At Barclays we are dedicated to helping small and medium-sized enterprises meet the challenge of trading around the world with confidence. Whether a company is ‘born global’ or has been trading solely in the UK for twenty years and is looking to export for the first time, we have the experts in place across the globe to offer advice and support so we can help businesses start exporting now.

To highlight some of the benefits that come from exporting, we commissioned independent research among 1,500 UK businesses. The findings of that research, launched today, and reveal just how beneficial exporting can be:

  • Businesses that export grow by almost a third in just two years
  • Almost a third (29 per cent) of small and medium sized enterprises (SMEs) see a positive impact on their bottom line within just six months of expanding into international markets
  • Over half (54 per cent) said this growth exceeded their expectations
  • An average of 336,000 more people are being employed across the UK as a result of businesses exporting or selling to overseas customers

Given the positive impact on the bottom line of a business, it’s not surprising that 31 per cent of those who currently export are planning on branching into new markets in the next year and a further 24 per cent in the next two years.

And, with continuing uncertainty in the Eurozone, the research found that businesses are now looking for export opportunities further afield. As shown by the infographic, nine out of the top ten countries that businesses who’ve been exporting for three years or more are planning on branching out to, are now outside of Europe, with Hong Kong, India, China and Australia and Canada topping the list.

What’s also interesting is that 87 per cent of businesses report other benefits to exporting, beyond business growth. These include having greater confidence in the longevity of the business (44 per cent), increased productivity (37 per cent), stronger innovation (28 per cent) and a longer lifespan for their products and services (27 per cent).

It’s true that this ‘expansion effect’ doesn’t happen without overcoming certain challenges. Exporting can be a risky activity. It may involve additional costs over merely selling to a domestic market. This can include owner-managers’ time to scope out a new market, finding additional resources (raising finance, finding staff etc.) to increase output capacity, developing appropriate marketing activities, overcoming language and cultural challenges as well as understanding and meeting different national regulatory standards.

However, despite these potential costs and associated risks, SMEs report that the benefits of exporting were better than anticipated: 15% of owner-managers said the experience was much better than expected and 39% better than expected.

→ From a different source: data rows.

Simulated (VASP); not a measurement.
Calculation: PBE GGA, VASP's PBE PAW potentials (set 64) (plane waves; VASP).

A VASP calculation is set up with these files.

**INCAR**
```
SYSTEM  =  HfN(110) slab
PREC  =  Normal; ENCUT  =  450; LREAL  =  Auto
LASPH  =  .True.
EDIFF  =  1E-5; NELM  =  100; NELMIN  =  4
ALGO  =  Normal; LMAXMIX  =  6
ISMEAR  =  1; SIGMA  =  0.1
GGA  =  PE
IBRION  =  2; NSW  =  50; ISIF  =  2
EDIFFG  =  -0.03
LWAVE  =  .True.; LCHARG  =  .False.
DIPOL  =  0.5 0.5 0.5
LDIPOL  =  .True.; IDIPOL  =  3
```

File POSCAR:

And one final word of encouragement – to the smallest of small businesses, the 46% who in our research thought that they were too small to export: In fact, 43% of small businesses saw the positive impact of exporting within just six months, compared to only 16% of larger businesses (with a turnover of between £1 million and £5 million).

It’s clear from our research that exporting can have very positive results right across the business. Those SMEs that are already exporting are not standing still and are already considering expanding their sales footprint beyond their current markets. The challenge now is for those firms that are not exporting but have the potential to do so to take the first steps on their journey into overseas markets.